Very well said. Found this article via twitter and I'm glad I did. Followed and upvoted :)

This is a good perspective of where we are at. It's easy to forget that most people just don't get it still, when you're on here and everyone is talking about crypto like it's normal.

@crypmate nice read, great post ! I found you on my daily money top list and strongly believe your post is undervalued, so I upvoted and resteemed your post ! All the best !!

Excellent piece, though I will dispute where we are on the curve. We are beyond Pioneer and into early adopter phase. Granted, this timeline is moving slowly, but it always corresponds with the difficulty of adoption. In this case, the learning curve is significant. I believe that will accelerate dramatically over the next two years and we will be early mainstream by late 2020.

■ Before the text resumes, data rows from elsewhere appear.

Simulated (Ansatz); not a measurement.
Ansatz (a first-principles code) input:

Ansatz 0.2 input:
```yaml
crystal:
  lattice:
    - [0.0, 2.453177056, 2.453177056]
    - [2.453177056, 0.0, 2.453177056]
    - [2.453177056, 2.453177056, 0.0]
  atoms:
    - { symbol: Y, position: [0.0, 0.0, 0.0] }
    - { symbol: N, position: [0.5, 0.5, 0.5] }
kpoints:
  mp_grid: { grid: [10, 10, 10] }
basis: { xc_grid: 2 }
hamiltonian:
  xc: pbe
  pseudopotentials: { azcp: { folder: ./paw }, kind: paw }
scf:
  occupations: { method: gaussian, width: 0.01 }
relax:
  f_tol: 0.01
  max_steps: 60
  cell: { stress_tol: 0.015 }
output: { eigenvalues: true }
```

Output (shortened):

Great read and Thank you. I first heard, and looked into bitcoin in 2012, and was talked out of it. I got in early May, just before $2,000, I just wish I had more to invest. I thought people were crazy when I heard predictions of $5,000 by year end, I knew it would rise, but $5000? Now I know there is no limit!

Thanks again!

Great write up! I read BTC to $6000 by year end and $13,000 by FEB 2018. Only 1% of people know about BTC, once we hit 3%--KABOOM!

take the red pill, enjoy the ride

so true. I have to remind myself that it is still early in the game and that most people outside the crypto bubble have no idea how it works.